Chris Carpenter pitches for a team once owned by America's largest brewery in a stadium that shares its name with a brand of beer. But should Carpenter wish to toast any of his victories this season he'll have to wait until he leaves the ballpark.
That's because the St. Louis Cardinals don't allow beer or other alcoholic beverages in their clubhouse. Same for the Colorado Rockies, who play at Coors Field, and the Milwaukee Brewers, who are not only named after beer makers but play in a stadium (Miller Park) sponsored by a beer company before a mascot who once celebrated home runs by plunging down a plastic slide into a huge faux beer mug.

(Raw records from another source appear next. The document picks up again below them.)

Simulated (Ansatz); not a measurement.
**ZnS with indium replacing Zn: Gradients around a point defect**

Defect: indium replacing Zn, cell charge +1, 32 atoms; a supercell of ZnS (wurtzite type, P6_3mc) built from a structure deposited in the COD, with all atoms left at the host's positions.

So although the Red Sox caused a stir when new Manager Bobby Valentine announced last month that his team would also be going dry, Boston was actually late to the non-alcoholic party since 18 teams -- including the Dodgers, New York Yankees, New York Mets and Chicago Cubs -- had already had their last call.
Last fall, officials in the commissioner's office considered a league-wide ban on alcohol in the locker room, an idea that is still under discussion, a baseball official confirmed this week.
All this is good news for Jan Withers, national president of Mothers Against Drunk Driving, a group that for three decades has called for responsible drinking.
"Celebrities -- and sports figures are major celebrities in this country -- are role models. So it is an effective statement when they ban alcohol in the locker room," she says.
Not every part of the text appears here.